MOV.L (GBR, Disp33s), Rn //+/- 4GB
MOV.Q (GBR, Disp33s), Rn //+/- 4GB
Mostly because GBR displacements are unscaled.
Plan for XG3 is that all Disp33s encodings would be unscaled.
BJX2 can also do (PC, Disp33s) in a single logical instruction...
But, RISC-V can't...
Likewise, no one seems to be bothering with 64-bit ELF FDPIC for RV64
(there does seem to be some interest for ELF FDPIC but limited to 32-bit >>> RISC-V ...). Ironically, ideas for doing FDPIC in RV aren't too far off
from PBO (namely, using GP for a global section and then chaining the
sections for each binary).
How are you going to do dense PIC switch() {...} in RISC-V ??
Already implemented...
With pseudo-instructions:
SUB Rs, $(MIN), R10
MOV $(MAX-MIN), R11
BGTU R11, R10, Lbl_Dfl
MOV .L0, R6 //AUIPC+ADD
SHAD R10, 2, R10 //SLLI
ADD R6, R10, R6
JMP R6 //JALR X0, X6, 0
.L0:
BRA Lbl_Case0 //JAL X0, Lbl_Case0
BRA Lbl_Case1
...
Currently, BGBCC does not use this strategy.

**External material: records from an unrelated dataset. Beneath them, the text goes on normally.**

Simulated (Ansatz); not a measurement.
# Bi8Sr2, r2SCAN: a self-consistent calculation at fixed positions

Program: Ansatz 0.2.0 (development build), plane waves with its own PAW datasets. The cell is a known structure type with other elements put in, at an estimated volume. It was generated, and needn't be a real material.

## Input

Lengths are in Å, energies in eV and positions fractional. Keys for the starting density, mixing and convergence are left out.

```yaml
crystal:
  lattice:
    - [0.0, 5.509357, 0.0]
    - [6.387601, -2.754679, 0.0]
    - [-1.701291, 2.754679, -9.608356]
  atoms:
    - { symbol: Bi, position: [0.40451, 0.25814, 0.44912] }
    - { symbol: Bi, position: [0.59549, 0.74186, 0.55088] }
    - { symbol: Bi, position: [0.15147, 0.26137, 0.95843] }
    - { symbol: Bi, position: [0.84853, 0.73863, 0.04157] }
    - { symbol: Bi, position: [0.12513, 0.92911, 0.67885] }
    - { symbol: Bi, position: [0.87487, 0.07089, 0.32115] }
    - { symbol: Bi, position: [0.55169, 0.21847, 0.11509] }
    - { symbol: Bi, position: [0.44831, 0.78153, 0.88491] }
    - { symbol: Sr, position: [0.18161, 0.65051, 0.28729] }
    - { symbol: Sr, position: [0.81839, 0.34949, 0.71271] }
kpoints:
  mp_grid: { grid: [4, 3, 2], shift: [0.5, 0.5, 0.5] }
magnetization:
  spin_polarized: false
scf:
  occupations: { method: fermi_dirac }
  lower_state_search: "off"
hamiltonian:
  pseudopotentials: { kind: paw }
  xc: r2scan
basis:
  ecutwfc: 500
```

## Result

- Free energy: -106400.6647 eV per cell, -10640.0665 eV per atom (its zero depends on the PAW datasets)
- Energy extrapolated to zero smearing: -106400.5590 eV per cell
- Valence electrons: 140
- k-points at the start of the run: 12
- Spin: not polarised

Though, for 64-bit constants it could be more compact and faster.
But, better still would be having Jumbo prefixes or similar, or even a
SHORI instruction.
Better Still Still is having 32-bit and 64-bit constants available
from the instruction stream and positioned in either operand position.
Granted...
Say, 64-bit constant-load in SH-5 or similar:
xxxxyyyyzzzzwwww
MOV ImmX, Rn
SHORI ImmY, Rn
SHORI ImmZ, Rn
SHORI ImmW, Rn
Where, one loads the constant in 16-bit chunks.
Yech
But, 4 is still less than 6.